This volume of Romantic Circles Praxis Series includes an editor's introduction by Charles Rzepka, essays by Peter G. Buckley, Jeffrey N. Cox, Jerrold E. Hogle, Robert Hoskins, Debbie Lee, and Charles Rzepka.

This Praxis volume began as two modern stagings of the 19th century play Obi; or Three-Finger'd Jack. The first staging was at the Playwright's Theater in Boston, on July 18, 2000. It included, besides staged portions of the play, papers read by Charles Rzepka, Peter Buckley, Jeffrey Cox and Debbie Lee. These papers formed the backbone of this Praxis volume. The second production was at Arizona State University, at the year 2000 Conference of the North American Society for the Study of Romanticism (NASSR). It included the papers mentioned above and also the essay by Robert Hoskins included in this volume. Video excerpts of the Boston production are included as well, linked to plain text versions of the Obi melodrama and Obi pantomime. A scholarly edition of the Obi pantomime is forthcoming from Romantic Circles, edited by Jeffrey N. Cox.

The text is encoded in HTML, but features no frames and a limited use of tables. It will work best with Netscape 4.0 or Internet Explorer 4.0 or higher or a comparable browser; earlier browsers may not display everything properly. Because you may enter and exit these files along multiple paths, you may need to use the back-arrow button on your browser to return to your starting point. The full text of the volume, like all hypertexts in the Romantic Circles Praxis Series, is fully searchable.

The essays and other files were marked up in HTML by Joseph Byrne at the University of Maryland. The volume cover and contents page were also designed and marked up by Joseph Byrne.

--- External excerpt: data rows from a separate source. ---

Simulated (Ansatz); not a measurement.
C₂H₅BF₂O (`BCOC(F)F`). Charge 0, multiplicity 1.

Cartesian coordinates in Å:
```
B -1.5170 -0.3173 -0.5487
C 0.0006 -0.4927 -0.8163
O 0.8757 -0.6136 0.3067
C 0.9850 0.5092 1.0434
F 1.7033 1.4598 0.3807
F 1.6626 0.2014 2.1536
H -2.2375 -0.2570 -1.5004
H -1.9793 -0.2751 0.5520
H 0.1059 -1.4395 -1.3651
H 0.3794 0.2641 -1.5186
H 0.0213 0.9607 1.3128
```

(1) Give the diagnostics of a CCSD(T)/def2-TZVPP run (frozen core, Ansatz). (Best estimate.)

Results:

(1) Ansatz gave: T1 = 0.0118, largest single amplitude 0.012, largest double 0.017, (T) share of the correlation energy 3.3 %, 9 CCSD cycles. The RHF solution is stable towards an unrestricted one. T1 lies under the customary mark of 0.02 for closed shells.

All the images used with the Obi volume derive from the Sylvester Harrison/Edward Orme engraving depicting Maria DeCamp and Charles Kemble in the Obi pantomime production of the cave scene. The Harrison/Orme engraving is used courtesy of the Harvard Theater Collection.

About the Romantic Circles Praxis Series

The Romantic Circles Praxis Series is devoted to using computer technologies for the contemporary critical investigation of the languages, cultures, histories, and theories of Romanticism. Tracking the circulation of Romanticism within these interrelated domains of knowledge, RCPS recognizes as its conceptual terrain a world where Romanticism has, on the one hand, dissolved as a period and an idea into a plurality of discourses and, on the other, retained a vigorous, recognizable hold on the intellectual and theoretical discussions of today. RCPS is committed to mapping out this terrain with the best and mo st exciting critical writing of contemporary Romanticist scholarship. The Romantic Circles Praxis Series was formerly known as Romantic Praxis: Theory and Criticism. The name was changed in November 1999.

About the Contributors

Peter Buckley is an Associate Professor of History at The Cooper Union and a Fellow the the New York Institute for the Humanities at NYU. He has written widely on the development of New York's popular culture in the nineteenth century and his most recent survey of the subject is "Popular Culture and Paratheatricality" in The New Cambridge History of the American Theatre.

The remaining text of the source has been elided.